Methane tractor trial a success for large-scale horticulture business

A large-scale Cornish vegetable grower has had success trialling a methane-powered tractor. Having put the tractor through its paces for nearly 12 months, Daniel Collins, Farm Operations Manager at Riviera Produce, has been impressed with its performance.

“Innovation and sustainability are two of our key values here at Riviera,” says Daniel Collins. “We are constantly striving to do things in the most efficient way possible, while also being mindful of our environmental impact.”

Efforts to reduce the business’ carbon footprint include installing renewable energy systems and using cover cropping. Reducing fossil fuel use was the next natural step, and Daniel wanted to explore innovative ways of doing so: “A big part of our carbon footprint is diesel use, so we’re keen to find a more sustainable fuel option.”

Putting the T6 to the test

With over 8,000 acres and as one of the UK’s leading producers of brassicas, Riviera Produce runs a fleet of 60 New Holland tractors. Daniel and his colleagues jumped at the opportunity to trial the methane-powered New Holland T6 in July 2021, putting it to work alongside the diesel-powered fleet. They tested the tractor across most operations, including haulage to the packhouse, fertiliser spreading and groundwork.
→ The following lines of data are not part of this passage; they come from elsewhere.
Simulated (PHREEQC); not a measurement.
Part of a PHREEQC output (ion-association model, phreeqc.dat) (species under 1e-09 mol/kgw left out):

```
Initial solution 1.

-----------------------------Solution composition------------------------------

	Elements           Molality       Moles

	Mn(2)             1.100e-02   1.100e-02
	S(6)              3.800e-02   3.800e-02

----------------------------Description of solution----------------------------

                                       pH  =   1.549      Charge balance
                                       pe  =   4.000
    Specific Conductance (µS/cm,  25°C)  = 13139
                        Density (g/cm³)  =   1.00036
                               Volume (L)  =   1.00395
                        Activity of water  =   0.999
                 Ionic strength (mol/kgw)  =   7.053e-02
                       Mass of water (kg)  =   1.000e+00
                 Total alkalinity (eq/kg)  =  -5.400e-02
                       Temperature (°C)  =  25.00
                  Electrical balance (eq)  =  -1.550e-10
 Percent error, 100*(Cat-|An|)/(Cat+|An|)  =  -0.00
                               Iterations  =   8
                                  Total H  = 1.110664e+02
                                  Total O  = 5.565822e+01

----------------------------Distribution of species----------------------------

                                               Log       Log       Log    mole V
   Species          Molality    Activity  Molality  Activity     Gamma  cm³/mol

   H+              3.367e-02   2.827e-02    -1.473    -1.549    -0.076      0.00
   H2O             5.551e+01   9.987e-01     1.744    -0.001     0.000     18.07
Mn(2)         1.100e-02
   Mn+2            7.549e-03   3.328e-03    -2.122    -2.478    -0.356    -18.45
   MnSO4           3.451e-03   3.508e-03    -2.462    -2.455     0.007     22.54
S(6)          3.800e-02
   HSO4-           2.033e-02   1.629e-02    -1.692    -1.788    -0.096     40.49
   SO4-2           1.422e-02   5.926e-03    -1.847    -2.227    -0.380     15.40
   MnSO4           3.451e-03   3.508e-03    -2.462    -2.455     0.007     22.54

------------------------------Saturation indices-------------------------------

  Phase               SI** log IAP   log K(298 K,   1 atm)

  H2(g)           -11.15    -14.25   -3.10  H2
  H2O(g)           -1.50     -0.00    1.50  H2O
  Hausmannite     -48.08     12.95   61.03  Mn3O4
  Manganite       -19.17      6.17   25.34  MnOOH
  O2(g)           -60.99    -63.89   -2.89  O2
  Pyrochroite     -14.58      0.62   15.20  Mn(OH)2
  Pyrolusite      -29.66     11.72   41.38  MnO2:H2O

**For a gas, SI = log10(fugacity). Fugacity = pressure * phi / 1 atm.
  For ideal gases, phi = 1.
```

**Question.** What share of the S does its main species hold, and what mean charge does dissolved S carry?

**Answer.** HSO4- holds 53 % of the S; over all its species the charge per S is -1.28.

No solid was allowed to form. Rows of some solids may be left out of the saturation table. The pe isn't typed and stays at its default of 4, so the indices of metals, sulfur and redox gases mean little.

“Most people would never have known it wasn’t a diesel tractor,” says Daniel. “We put it through its paces like any other tractor on the farm. It’s proved to be a versatile machine and has stood up to every challenge. When compared with our conventional diesel tractors, it performed in equal measure.”

Running costs and overall reliability of the tractor matched up well with their conventional machines. “Reliability is key for us as a business, and this is something we really look for in a tractor,” he says. “It was great to see that the methane tractor was just as reliable as our other machines.”

Locally-produced fuel increases appeal

The only challenge was the fuel capacity, explains Daniel: “We did find we were having to refuel every three to six hours. But the refuelling process itself was quick and simple, with the methane supplied in large gas tanks and a fuel bowser that could be brought out to the field.”

The methane fuel was provided by local company Bennamann, which has developed a system to capture biogas from covered slurry lagoons on dairy farms in the Cornwall County Farms Estate and convert it to compressed biomethane.

“The fact that the fuel is produced just ten minutes down the road is a big plus for us,” says Daniel. “It’s a much more sustainable option than using finite fossil fuels. As the technology and fuel infrastructure develops, we will definitely be considering updating our fleet to include methane-powered vehicles.”